Face Recognition and Tracking with OpenCV (Part One)
Face Recognition and Tracking with OpenCV
In the upcoming series of articles, I will try to explain how to use OpenCV to perform object recognition. Step by step, I will try to explain how to achieve interesting results quickly. I want to clarify that the subject of the article/tutorial is not random. The theme of face recognition and tracking is part of a study carried out on various AI technologies as part of a research project, Alex (Auto Learning Experiment), which we have been pursuing for some time at Eclettica with the goal of simulating a human-machine interaction.
So, why start with OpenCV?
I believe it is a simple-to-use framework and a good starting point for those needing image processing capabilities in their applications.
However, before diving into the face recognition example, I think it’s necessary to have an overview of the framework’s general characteristics and its basic structures, if nothing else, to have a clearer understanding of what we’ll see later.
OpenCV is an open-source library specialized in image processing and machine learning. It is released under a BSD license, making it free for both academic and commercial use. The development interfaces are varied: C++, C, Python, and Java, and it runs on Windows, Linux, Mac OS, iOS, and Android. For our example, we will use Python as the programming interface.
OpenCV is essentially structured into 4 main modules: CXCORE, CV, ML, HighGUI, although there are other interfaces to simplify development, like the one for accessing webcams.
In summary, OpenCV’s framework is structured as:
- CXCORE: implements data structures and functions for handling images and videos.
- CV: a module specialized in image processing and analysis, calibration, and tracking.

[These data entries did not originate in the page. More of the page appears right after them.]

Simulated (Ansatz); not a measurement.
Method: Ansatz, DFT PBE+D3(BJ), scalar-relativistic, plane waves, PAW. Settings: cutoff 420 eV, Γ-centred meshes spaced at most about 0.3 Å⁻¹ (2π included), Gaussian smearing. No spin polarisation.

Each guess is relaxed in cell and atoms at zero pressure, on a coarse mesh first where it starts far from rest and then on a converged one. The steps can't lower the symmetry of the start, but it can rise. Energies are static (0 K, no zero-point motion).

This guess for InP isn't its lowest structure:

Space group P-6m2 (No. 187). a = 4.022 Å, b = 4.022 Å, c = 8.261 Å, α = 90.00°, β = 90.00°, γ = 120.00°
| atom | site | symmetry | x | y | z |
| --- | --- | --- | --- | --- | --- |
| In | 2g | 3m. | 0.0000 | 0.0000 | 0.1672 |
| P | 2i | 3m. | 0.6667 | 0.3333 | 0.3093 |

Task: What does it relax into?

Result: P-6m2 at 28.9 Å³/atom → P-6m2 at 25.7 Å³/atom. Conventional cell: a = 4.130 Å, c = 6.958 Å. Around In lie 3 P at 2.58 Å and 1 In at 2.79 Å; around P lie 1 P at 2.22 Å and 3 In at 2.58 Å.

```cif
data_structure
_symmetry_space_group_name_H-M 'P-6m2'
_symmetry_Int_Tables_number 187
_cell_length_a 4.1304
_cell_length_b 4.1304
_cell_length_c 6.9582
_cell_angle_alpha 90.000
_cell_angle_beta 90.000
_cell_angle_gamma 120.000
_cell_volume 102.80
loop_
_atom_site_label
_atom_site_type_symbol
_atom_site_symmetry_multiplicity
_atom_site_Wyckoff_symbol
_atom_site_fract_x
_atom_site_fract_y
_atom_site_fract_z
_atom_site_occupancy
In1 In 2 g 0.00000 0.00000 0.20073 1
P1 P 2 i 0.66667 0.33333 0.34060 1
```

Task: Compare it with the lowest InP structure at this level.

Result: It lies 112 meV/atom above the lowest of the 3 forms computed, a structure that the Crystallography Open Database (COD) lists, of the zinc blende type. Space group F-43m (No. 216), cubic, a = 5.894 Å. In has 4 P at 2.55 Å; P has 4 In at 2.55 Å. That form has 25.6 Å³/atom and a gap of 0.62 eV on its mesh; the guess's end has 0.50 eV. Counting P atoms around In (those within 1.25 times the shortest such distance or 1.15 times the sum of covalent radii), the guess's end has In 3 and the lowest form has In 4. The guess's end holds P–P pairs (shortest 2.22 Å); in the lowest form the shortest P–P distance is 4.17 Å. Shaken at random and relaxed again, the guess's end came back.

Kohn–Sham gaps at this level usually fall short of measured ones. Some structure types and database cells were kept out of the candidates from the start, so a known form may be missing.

- ML (Machine Learning): contains numerous functions on machine learning and pattern recognition, such as clustering and classification.
- HighGUI: implements user interface (GUI) definitions.
For our example, we will primarily analyze the CXCORE, CV, and HighGUI modules. We will also use interfaces to capture video streams from webcams. I will assume that the system is ready for using Python (in our case, version 3.6) and OpenCV.
For completeness, remember that in a Linux environment, you can install the precompiled version of OpenCV for Python simply by running:
$ yum install numpy opencv*
or for Ubuntu or Debian:
sudo apt-get install libopencv-dev python-opencv pip install numpy
where numpy is a powerful mathematical library and is a prerequisite for installing OpenCV.
To verify the correct installation of OpenCV, just use a Python console and write the following lines of code:
>>> import cv2 >>> print (cv2.__version__)
Great! Let’s start examining the first methods we have available for image management. Let’s try to understand how we can load and modify a single image.
To read an image from a file, simply invoke the cv2.imread(arg1,arg2) method, which accepts two arguments:
- arg1: is the path of the image to load
- arg2: is a flag that can take the value 1, 0, or -1
- cv2.IMREAD_COLOR: the value is set to 1 for color images.
- cv2.IMREAD_GRAYSCALE: the value is set to 0 for grayscale images.
- cv2.IMREAD_UNCHANGED: the value is set to -1 for images with transparency.
Let’s try to write the following lines of code:
import cv2 img = cv2.imread('example1.jpg',1)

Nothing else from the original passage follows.